This afternoon I sat in on a wonderful event at the NYPL’s Schomburg Center for Research in Black Culture. It was a talk by Philip Hoose, author of the superb nonfiction book, Claudette Colvin: Twice Toward Justice, and Claudette Colvin herself. The event was for the Junior Scholars Program so the room was full of attentive teens as well as a few adults. For me, listening to Phillip and then Claudette speak to this particular audience made what they said all the more moving.
Philip began telling how he first learned of Claudette when researching his book We Were There Too, how he then wanted to tell her story, how he tracked down a reporter who was in touch with Claudette, and then how he was quietly persistent, checking in with his contact every few months until one day Claudette was ready to speak to him. He spoke of how he was able to “drag an important story from under the carpet of history.” He then gave an overview of the book, of the teenager Claudette refusing to move months before Rosa Parks, of her being jailed, of her courage when she later became part of a law suit against Montgomery that eventually overturned bus segregation in Montgomery, and much more. There was at least one audible gasp from the young people in the audience when he presented a particular harsh story before he turned things over to Claudette.
And boy was she impressive. She vividly recalled for us the memory of the click of the key when she was thrown into jail. She spoke of the way her teachers had filled her up so on that day she felt history glued her to that bus seat. She reminded me of something I’d not thought of till then — that I had been in Montgomery at that time, barely three years old and my sister still a baby. My parents were involved too, driving people during the boycott. But this isn’t about us, it is about Claudette. And let me tell you, after reading the book, I was profoundly moved by seeing her and hearing her, especially in that venue and with those young people. I thank @editorgurl for alerting me to this event.
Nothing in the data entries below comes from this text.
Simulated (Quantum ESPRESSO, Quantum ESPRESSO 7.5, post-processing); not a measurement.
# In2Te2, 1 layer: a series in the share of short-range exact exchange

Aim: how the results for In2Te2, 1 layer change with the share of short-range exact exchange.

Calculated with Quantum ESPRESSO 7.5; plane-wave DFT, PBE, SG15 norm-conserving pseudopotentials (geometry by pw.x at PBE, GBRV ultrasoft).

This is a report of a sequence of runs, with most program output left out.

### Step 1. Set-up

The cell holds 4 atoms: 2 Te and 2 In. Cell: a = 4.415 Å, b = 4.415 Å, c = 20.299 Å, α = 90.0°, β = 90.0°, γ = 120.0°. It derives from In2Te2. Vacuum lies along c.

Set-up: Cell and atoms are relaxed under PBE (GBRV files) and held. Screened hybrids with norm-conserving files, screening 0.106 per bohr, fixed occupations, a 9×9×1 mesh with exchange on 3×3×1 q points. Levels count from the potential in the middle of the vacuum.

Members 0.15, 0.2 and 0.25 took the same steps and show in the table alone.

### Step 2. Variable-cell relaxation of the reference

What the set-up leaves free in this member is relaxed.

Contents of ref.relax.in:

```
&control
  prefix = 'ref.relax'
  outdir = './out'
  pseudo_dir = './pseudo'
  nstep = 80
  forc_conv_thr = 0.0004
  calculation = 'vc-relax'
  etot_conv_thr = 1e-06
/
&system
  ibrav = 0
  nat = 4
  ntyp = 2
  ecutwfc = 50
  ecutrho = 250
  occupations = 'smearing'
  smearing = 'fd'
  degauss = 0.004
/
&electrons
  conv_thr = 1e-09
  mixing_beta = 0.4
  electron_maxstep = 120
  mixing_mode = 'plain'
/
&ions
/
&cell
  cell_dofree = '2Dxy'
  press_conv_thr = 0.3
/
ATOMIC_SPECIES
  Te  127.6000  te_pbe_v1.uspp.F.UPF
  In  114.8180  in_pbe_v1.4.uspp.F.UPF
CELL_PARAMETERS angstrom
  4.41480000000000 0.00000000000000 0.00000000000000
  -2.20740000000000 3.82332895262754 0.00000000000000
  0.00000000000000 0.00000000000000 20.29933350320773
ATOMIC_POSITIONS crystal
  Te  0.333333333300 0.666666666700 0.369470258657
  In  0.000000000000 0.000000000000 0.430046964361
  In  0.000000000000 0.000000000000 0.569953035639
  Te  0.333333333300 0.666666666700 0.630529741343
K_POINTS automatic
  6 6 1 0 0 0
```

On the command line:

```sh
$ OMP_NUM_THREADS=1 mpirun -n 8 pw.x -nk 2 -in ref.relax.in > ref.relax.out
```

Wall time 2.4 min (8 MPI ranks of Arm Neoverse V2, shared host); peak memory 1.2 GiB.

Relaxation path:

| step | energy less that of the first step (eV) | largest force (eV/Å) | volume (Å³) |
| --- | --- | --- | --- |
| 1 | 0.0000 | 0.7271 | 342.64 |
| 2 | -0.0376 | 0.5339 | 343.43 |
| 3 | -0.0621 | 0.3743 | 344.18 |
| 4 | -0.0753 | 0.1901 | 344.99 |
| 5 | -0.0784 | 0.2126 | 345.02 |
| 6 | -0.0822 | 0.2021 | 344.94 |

And I highly, highly, highly recommend the book. Hoose’s research is remarkable, but it is the way he seamlessly interweaves Claudette’s own memories with his third person account (sprinkled with other quotes) that makes this book so outstanding. Hoose does a beautiful job bringing in Jim Crow, the players, the situations, the trials, the arrests, and so much more while keeping Claudette’s own words front and center. I think this book does an extraordinary job helping young readers today get a sense of that time through Claudette’s words and experiences.
The questions from the teens today were moving and interesting, reflective of their distance from a totally different time. One asked if Claudette had been angry all the time. But she had not. Another asked about her heroes and she spoke of Martin Luther King and Malcolm X.
Today I heard and saw history right smack in front of me.